Did he give any examples of the fabricated stories? Like you I rarely refer to the Telegraph.
Back at the bitchfest already. Michael Howard and Shirley Williams, elder statespeople we could fairly expect to be able to see both sides of an issue, on the radio this morning. Both started with the obligatory 'after the terrible events....we have to calm down' then both got rather hysterical, talking over each other, demanding more time to speak etc. To be fair Howard was marginally less hysterical and did make one very clear point (I wonder if this is a Leave strategy or just Howard talking) : there are only 3 facts (as opposed to speculation) that can be claimed, all in the event of leave -
- we will no longer need to pay our membership fees
- we will no longer have an open border to EU migrants
- we will no longer have to factor the European Court of Justice into our decision making
Of course the debate is about whether the consequences of these things would be good or bad. And the answer is 'a bit of both'. But this is a pretty clear and undeniable statement.
If I am offering Leave some positives, I should do the same for Remain. Much has been made of EU regulation. It is true that since 2008 we have voted against, and been out voted, 58 times (on issues that frankly are so technical most of us wouldn't understand or care about them), more than any other country. We have voted in favour of EU legislation over 2,200 times. So for all these laws presumably we would have created the same through Parliament without the EU. France takes a different approach - rather than vote against it abstains when it disagrees and knows it will be outvoted. And it does it much more often, as it is a dirigiste regime, and the EU is a free market one.

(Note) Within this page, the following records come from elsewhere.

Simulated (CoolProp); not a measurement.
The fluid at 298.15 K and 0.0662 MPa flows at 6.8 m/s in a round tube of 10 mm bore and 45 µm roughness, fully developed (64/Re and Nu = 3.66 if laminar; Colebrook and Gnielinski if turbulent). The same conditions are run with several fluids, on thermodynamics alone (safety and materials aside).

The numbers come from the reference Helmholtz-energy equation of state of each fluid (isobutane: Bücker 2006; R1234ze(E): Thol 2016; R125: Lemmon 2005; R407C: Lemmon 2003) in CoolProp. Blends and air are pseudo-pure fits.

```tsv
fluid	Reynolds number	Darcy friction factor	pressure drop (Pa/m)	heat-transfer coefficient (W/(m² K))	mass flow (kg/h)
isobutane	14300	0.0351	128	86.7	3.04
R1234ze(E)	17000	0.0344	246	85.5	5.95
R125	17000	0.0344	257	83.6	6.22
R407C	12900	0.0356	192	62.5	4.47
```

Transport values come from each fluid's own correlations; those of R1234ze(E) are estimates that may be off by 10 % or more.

There are 3 areas where we would have significant leeway in making changes in terms of law if we leave:
- employment law - we already have the weakest/most 'free market' (depending on your perspective) in the EU
- environmental law - if our beaches are cleaner now than 20 years ago it is entirely due to EU law
- regulation of the financial sector - for those with short memories poor regulation of this charming and life affirming industry was partly responsible for the now 8 years of austerity we have been going through.
I am surprised more has not been made of this.
Finally, would this be a fair characterisation of the way the Leave campaign is now positioning itself?
- anti establishment/ elite
- pro ' working class British'
- anti big business, especially multinationals
- pro 'democracy'
Given the personal backgrounds of most of the leadership of the campaign, this is some trick to pull off.